But maybe not so for Ella. She loves her brother, but it really bothers her that Milo gets to eat all of the things that she cannot. Often, when I make wheat-free bread I serve it to both of them. Or when we go out to Mexican restaurants we order a quesadilla made with corn tortillas and they happily share it. (He now shies away from those made with flour tortillas). But sometimes, it is impossible to find equal solutions for both. Earlier this week, we had an impromptu visit at my sister’s house. Some of us were eating garlic bread, made the traditional way. Ella’s eyes always go to the things that she cannot have and often ignores the fact that she has a plate full of options but maybe due to her human nature, she only wants what she cannot have. And then we are all subjected to an earful of whining and complaining. Nobody is more sympathetic than I am. If you have ever read my blogs before you know that I would do just about anything to take her allergies away. But I am also a parent who wants to raise a child that is respectful of others, does not complain, and is thankful that she has so many food choices. She does not suffer and I want to make her aware of that. Since she is only 4. I cannot tell her about the story that I heard on the news recently about the rising numbers of American children who are malnourished or starving. These are difficult concepts for a child of her age to grasp. Hopefully in time, she will be able to look at this situation and realize how lucky she actually is.

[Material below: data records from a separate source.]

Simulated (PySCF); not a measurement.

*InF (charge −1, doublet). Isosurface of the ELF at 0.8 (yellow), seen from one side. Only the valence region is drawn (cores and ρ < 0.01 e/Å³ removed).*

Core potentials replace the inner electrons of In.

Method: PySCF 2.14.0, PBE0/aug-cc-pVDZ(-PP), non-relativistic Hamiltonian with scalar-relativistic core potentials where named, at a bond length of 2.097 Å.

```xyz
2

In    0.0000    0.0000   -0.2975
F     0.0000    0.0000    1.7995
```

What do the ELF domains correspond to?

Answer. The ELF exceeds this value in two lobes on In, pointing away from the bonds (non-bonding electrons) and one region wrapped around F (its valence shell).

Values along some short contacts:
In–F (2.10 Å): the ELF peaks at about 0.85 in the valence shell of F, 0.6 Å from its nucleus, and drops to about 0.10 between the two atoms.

It eats her up that her cousins are free of allergies. But it enrages her that Milo, Gabe and I eat something that she cannot. It has gotten to the point where she reads me the riot act when I buy a normal loaf of bread. And if I do, I had better damn well have an equal solution for her. Most of the time, I am able to pull it off. But it is not easy, especially when I am working so much. There is no doubt in my mind that everyone who had a child with allergies, deals with this on some level. Often, Ella will say, “I wish Milo couldn’t eat wheat. I wish Maddie could not have nuts.” She just wants to fit in and it must be horrible to feel so isolated.
So, in answer to my own question, “What to do when one child has food allergies and the other does not?” I simply do not know. This is all stuff that we are trying to figure out as we all take this journey together. Hopefully, all of this will get easier in time. And like so many things having to do with parenting, I wish I knew!